Letting Go of Heartaches at 40


It’s two weeks before I turn forty, and I woke before the sun’s rays lit the surrounding world. Something in me was restless, not in the usual way. My soul was awakening, and I could feel it.


I made my tea and sat on my bed, swallowing all the emotions that had been moving through my heart and soul from the night before into this new morning. Forty. In fourteen days, I would turn forty. The number felt heavy when I heard it, like a suitcase packed for someone else. Inside were old birthdays, long-lost loves and friends, and the jobs I had performed over the past twenty years.


Where was I now, and what was the future holding? So many doors had closed softly while others had slammed shut.


I had imagined turning forty very differently. I thought it was the age when you were finished, when old age began to settle in. But now I felt the opposite. It felt like a beginning, a reawakening, when I finally started to understand things about myself and about life. I was free from robotic conditioning—or so I believed—free from binding myself to marriage, to one soul I barely knew.


Forty looked like a place where love stayed, but only now could I see that it wasn’t. It was always presented as a time when careers made sense, and everyone knew how to fold a fitted sheet. But was any of that true? Was my career stable, or was the sheet still too loose to ever really fit?

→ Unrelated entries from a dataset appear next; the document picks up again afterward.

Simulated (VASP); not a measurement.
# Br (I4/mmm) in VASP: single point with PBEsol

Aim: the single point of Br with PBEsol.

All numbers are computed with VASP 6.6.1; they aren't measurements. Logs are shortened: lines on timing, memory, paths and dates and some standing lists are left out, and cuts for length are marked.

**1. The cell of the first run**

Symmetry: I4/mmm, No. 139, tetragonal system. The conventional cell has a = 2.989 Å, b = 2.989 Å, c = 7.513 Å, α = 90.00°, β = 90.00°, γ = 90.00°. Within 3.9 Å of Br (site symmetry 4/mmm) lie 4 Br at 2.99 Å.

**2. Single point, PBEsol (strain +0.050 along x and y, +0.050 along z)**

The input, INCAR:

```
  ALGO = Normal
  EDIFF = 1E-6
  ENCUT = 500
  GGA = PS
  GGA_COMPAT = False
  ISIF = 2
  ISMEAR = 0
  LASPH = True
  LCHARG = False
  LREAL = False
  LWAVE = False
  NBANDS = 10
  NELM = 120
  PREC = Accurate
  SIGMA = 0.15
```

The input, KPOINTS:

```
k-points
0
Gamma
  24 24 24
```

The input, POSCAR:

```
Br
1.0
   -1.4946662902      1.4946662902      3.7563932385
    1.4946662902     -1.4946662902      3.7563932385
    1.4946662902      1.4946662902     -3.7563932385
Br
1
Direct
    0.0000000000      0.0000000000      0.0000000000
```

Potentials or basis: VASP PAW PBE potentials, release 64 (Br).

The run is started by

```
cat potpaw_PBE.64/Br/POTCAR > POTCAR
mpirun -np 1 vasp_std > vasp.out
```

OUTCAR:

Heartaches—people who had left in hopes of brighter futures, friendships that dissolved without a fight but ended abruptly; dreams that expired politely while I was busy surviving.

I carried these experiences up my sleeve. Sometimes their weight felt unbearable; other times it felt light. None of it was beautiful, but it was proof that I had lived. People praise the twenties as if you’re supposed to have everything figured out by then, but you don’t. You’re just demonstrating and experimenting with the freedom of choice life has offered you.


You can remember without reliving. That’s what I felt.

Forty didn’t seem like an ending; it felt like an awakening. I no longer had to audition to be considered a friend. I didn’t have to reread chapters of my life where my story felt stuck. Life kept moving forward, as it always does. There is no stopping it.


I lifted my hands toward the sky. It was time for me to forgive myself, for I had not known any better. I forgave myself for staying too long where I should have left, for not knowing then what I know now, for mistaking almost-love for real love. I couldn’t be so hungry for love that it cost me my soul’s peace.

As these thoughts passed through my mind, the sun began to rise. Even the sun had an important place to be. Light filled my bedroom and touched the floor, and then my face.


Forty was a time for stronger love, for quieter friendships, for a life that was not performed but lived.

I remember my mom turning forty; it was such a monumental occasion. And now here I was. It felt as if my twenties and thirties had zipped by. I picked up my cup of tea. For the first time, I didn’t wish I were younger. I was happy where I was, and I was happy forty was two weeks away.


There were times, though, when these past experiences felt like mirrors, showing me where I was still unhealed. I couldn’t rush things into being what I wanted them to be. Everything in my life was a chapter. Nothing was a mistake, even if it broke me open—open enough to understand what life was about.


Opening old doors and trying to fix things wasn’t loyalty. Remembering what didn’t work out was simply reliving the past. I had to put the past down, because my future mattered more than holding on to what had already gone.


I had to release people who didn’t understand me, release outcomes that would never arrive, and release the fantasy that things might bloom in some other way.


I had to let myself off the hook, and I had to do it now. I had to let others off the hook as well. Life, as imperfect as it was, had to feel lighter. Forty couldn’t hand me certainty, but it could hand me peace.